New Acquisition: Fudo Myoo: The Indomitable Foe of Evil

April 25, 2012

Fudō Myōō is known as the Indomitable Foe of Evil in the Buddhist pantheon. Literally, his name means The Undefeatable Enlightened King of Buddhism. In the face of evil and falsehood, he is unyielding, unbeatable, indefatigable, and immovable.

Created in circa 1125 by a master of Buddhist sculpture, Fudō is carved from one solid block of rare Zelkova wood. He holds a sword to cut through illusion and a rope to bind up devils and demons. Amazingly, the arms, hands, and hair braid are all original and unrestored, as can be easily proved by examining the unbroken fine wood grain across the sculpture, down to the tips of the fingers on each hand.

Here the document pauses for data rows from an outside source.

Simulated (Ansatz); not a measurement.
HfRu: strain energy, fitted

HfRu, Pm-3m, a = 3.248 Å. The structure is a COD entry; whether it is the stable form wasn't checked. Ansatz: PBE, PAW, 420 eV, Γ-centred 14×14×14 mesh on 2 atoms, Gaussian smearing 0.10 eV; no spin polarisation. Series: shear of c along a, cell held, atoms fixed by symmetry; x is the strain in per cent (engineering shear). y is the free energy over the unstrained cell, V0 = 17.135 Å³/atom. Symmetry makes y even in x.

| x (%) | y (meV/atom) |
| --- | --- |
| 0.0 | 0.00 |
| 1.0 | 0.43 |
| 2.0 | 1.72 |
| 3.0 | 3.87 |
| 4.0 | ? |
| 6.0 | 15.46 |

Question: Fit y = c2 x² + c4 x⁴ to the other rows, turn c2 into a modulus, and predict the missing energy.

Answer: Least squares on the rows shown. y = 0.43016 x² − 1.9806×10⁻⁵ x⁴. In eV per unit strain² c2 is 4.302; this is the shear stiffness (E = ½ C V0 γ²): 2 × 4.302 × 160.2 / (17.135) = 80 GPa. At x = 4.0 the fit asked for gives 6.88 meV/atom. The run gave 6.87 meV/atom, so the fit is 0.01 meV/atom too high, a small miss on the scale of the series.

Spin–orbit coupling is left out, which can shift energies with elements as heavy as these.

Fudō Myōō: The Indomitable Foe of Evil, Japan, c. 1125, purchased with funds provided by Irene Christopher, Scott M. Delman, and the 2012 Collectors Committee

In Japan, it is extremely rare that a previously unknown and unrecorded twelfth-century wood sculpture comes to light, as this one has in the last year. This has led to speculation by the leading scholars of Japanese Buddhist art that this remarkable image was long hidden away as a “Secret Buddha” (Hibutsu) in an enclosed shrine, which would explain its astonishing condition as well as its unknown provenance. Such Hibutsu are hidden from sight, and light, by virtue of the sacred enclosure in which they are enshrined. Depending on the particular temple for which it was made, a Hibutsu may be shown to temple visitors once a year, once a decade, once a century, or never shown at all!

Fight fire with fire/fight evil with force: that is the message of Fudō’s fierce visage. Fudō is a powerful protective deity, and every painting and sculpture of him share these traits. From the front he is all power and strength, but from the back our Fudō shows a more feminine side—a softer, gentler stance, with flowing tresses. This is the yin-yang of masculine/feminine, force/gentleness, so deeply rooted in East Asian philosophy and art.

LACMA has three magnificent wood sculptures of the twelfth century or earlier—all three of these sculptures have a peaceful countenance in line with their gentler roles in the Buddhist pantheon. This Fudō is the first Japanese Buddhist sculpture at LACMA to show a fierce, protective appearance in line with his role as a foe of evil. Now in Los Angeles, he will surely defend us in the constant battle against evil in the world.

Robert T. Singer, curator and department head, Japanese art


Messages from a Fragile World: Washi Tales

September 20, 2011

On Thursday night, paper artist Ibe Kyoko and curator Hollis Goodall will discuss the current exhibition Washi Tales: The Paper Art of Ibe Kyoko, followed by a special, not-to-be-missed performance based on Ibe’s work, featuring actors and an ensemble of musicians playing traditional Japanese instruments. Below, Goodall provides insight into Ibe’s work. More information on Thursday’s event can be found here.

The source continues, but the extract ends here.